On June 20, Mary Coakley-Munk and Friends of La Jolla Shores filed a lawsuit against contractors T.B Penick and Sons, and Lithocrete supplier Shaw and Sons, for damages resulting from the deteriorating Map at Kellogg Park. The plaintiffs say the educational art installation depicting the ocean canyons off La Jolla Shores, and located at the corner of Camino Del Oro and Vallecitos, began crumbling in 2012.

Friends of La Jolla Shores allege T.B. Penick, the group hired to construct The Map, made claims about its durability and longevity, but The Map has come apart on two separate occasions during the past five years and T.B. Penick has refused to repair it.

T.B. Penick, however, said the lawsuit comes as a surprise. T.B. Penick Vice President Dave Golia, said the first course of action will be to “figure out what the specific, latest contentions are so we know what we’re responding to. At this point, our intention is to resolve the matter in a reasonable and amicable way.”
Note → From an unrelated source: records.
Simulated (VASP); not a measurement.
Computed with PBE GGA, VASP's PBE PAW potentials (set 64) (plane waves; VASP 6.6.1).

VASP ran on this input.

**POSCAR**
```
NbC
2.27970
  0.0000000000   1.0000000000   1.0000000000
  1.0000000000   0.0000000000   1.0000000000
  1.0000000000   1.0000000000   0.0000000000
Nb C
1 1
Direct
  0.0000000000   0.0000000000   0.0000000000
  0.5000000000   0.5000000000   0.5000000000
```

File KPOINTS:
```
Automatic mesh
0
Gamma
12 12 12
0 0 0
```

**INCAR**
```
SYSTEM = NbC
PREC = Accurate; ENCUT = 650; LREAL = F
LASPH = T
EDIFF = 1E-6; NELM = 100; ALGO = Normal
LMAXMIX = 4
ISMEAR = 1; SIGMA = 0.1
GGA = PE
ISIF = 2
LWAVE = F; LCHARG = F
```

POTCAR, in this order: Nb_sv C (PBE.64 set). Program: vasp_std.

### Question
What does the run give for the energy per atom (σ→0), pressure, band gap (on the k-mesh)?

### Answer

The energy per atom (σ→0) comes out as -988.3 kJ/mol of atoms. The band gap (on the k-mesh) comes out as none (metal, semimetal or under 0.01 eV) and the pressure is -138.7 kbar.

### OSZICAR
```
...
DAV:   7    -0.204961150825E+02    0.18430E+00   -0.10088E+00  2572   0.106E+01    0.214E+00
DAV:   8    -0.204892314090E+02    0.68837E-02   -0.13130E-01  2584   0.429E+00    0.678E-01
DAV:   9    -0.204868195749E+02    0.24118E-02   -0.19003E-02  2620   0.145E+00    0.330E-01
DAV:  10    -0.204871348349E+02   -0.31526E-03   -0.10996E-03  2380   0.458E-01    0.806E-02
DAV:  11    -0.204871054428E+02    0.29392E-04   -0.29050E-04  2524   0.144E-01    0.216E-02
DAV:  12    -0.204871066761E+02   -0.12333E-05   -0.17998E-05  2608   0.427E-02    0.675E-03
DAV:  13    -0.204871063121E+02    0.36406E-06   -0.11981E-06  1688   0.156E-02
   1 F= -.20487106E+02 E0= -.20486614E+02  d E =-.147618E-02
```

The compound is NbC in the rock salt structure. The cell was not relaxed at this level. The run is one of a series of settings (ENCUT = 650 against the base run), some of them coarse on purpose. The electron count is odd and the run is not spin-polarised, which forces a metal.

The purpose of The Map was laid out at the June 20 press conference by Friends of La Jolla Shores member Catherine Douglass.

“The Map was designed to create a beautiful, educational and scientifically accurate illustration of the topography of the deep water canyons, the location of the marine reserves, dive sites and points of interest, and to showcase the indigenous species,” Douglass told the assemblage.

The Map has areas of increasingly deeper shades of crushed blue glass covered in a laminating product called Lithocrete to show depth, and over 300 two-dimensional, bronze, life-sized replicas of the native species.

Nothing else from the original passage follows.